New York (CNN) — Over the past several days, hundreds of documents from a Jeffrey Epstein-connected lawsuit were unsealed and released for the first time. The last of those documents was unsealed Tuesday.

The full scope of Jeffrey Epstein’s alleged criminal activity has remained shrouded in mystery after the disgraced financier and convicted sex offender died in jail before he could face trial on federal sex-trafficking charges.

CNN has reviewed the newly unsealed documents, which were released piecemeal beginning last Wednesday and totaled over 4,500 pages. The files included the names and information of many dozens of people that were previously redacted, including some of Epstein’s accusers, prominent businesspeople, politicians and more.

An individual’s inclusion in the documents does not indicate that person was accused of any wrongdoing – and much of the information found in the documents has been reported on in various media outlets in the years since they were originally sealed.

However, the newly unsealed documents were also notable for the information they did not reveal.

There wasn’t a full list of unredacted names

During his life, Epstein, a well-connected financier, ran in elite circles, rubbing elbows with world leaders and prominent businesspeople, even after he pleaded guilty in 2008 to soliciting an underage prostitute and registered as a sex offender.

The question of who from Epstein’s well-heeled inner circle knew about – or participated in – his alleged illegal activities has been the source of anger and interest among victims’ advocates, law enforcement officials and members of the public in the years after the scope of Epstein’s crimes have become more well-known.

The documents are part of a 2015 civil defamation suit brought by Virginia Roberts Giuffre against Epstein’s former girlfriend, Ghislaine Maxwell , alleging Epstein sexually abused her while she was a minor with the help of Maxwell.

Giuffre and Maxwell settled the suit in 2017, and most of the court filings were unsealed in 2019, one day before Epstein died by suicide in jail. Maxwell was found guilty of sex trafficking in 2021 and sentenced to 20 years in prison.

However, hundreds of documents remained unavailable to the public until the judge overseeing the case ordered many of them to be unsealed and unredacted in a December 18 order.

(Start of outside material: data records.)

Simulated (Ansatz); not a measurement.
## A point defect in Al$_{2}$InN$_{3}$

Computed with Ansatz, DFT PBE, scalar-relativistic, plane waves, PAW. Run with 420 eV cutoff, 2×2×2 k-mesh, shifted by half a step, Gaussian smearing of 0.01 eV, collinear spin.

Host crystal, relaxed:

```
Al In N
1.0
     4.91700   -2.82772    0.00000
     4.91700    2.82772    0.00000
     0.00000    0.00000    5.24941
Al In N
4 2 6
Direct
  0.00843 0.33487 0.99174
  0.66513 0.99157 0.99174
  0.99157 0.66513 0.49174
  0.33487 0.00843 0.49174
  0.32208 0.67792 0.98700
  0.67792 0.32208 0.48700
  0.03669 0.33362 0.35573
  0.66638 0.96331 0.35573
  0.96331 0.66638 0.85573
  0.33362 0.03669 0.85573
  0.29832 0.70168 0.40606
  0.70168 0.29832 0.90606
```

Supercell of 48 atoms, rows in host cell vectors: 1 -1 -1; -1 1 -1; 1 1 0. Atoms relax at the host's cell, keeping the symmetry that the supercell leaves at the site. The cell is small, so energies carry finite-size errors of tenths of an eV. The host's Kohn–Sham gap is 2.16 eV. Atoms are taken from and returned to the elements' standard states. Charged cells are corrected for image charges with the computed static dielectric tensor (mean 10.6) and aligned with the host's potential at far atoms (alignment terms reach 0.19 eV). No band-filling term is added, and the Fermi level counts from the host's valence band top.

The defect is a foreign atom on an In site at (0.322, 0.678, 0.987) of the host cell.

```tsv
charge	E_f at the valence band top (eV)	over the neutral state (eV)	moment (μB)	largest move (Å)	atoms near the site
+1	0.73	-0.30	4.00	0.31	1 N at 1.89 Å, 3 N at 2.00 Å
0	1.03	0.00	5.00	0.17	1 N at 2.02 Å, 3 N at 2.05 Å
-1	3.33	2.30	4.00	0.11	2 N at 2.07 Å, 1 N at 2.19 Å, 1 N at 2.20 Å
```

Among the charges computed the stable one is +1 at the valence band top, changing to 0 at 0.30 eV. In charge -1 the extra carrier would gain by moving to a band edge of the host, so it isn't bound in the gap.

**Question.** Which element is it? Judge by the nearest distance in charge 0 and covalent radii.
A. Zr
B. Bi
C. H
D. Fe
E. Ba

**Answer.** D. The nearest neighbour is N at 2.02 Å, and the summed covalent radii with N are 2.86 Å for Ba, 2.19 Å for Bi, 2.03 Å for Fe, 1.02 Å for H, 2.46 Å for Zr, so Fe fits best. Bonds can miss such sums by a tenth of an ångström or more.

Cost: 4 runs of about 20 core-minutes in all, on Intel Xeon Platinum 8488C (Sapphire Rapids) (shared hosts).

And while many documents were unsealed in full, others still contained pages of redactions, meaning there are still plenty of unknowns regarding the case.

Epstein’s high-powered connections

Many of the people revealed in the documents already had known links to Epstein, including former presidents Bill Clinton and Donald Trump, Britain’s Prince Andrew, former New Mexico Governor Bill Richardson, French modeling scout Jean-Luc Brunel and Leslie Wexner, the founder of Victoria’s Secret – all of whom have denied wrongdoing in connection to Epstein.

Trump and Clinton are not directly accused of wrongdoing in the documents, and in an unsealed 2016 deposition, Giuffre denied knowledge of them participating in any sexual abuse crimes.

On Trump, Giuffre said she “never saw or witnessed Donald Trump participate in those acts, but was he in the house of Jeffrey Epstein? I’ve heard he has been, but I haven’t seen him myself, so I don’t know.”

When asked earlier this week about Trump’s name appearing in the newly unsealed documents, a Trump spokesperson reacted by attacking the media.  Trump in the past has sought to distance himself from Epstein.

Clinton’s name was mentioned many times in the unsealed court documents and depositions of several people who worked for Epstein, including accusations that Clinton “likes them young” and that the former president allegedly pressured Vanity Fair not to write about the disgraced financier. Former Vanity Fair editor Graydon Carter, who oversaw the magazine at the time, told CNN last week that the alleged pressure from Clinton “”categorically did not happen.”

Giuffre recounted meeting Clinton more than once, including at a dinner on Epstein’s island in 2002, but said she was not involved with him sexually.

“I didn’t have to do anything with Bill Clinton, he was never sexually involved with me. I’ve never witnessed him sexually involved with anybody else,” she said.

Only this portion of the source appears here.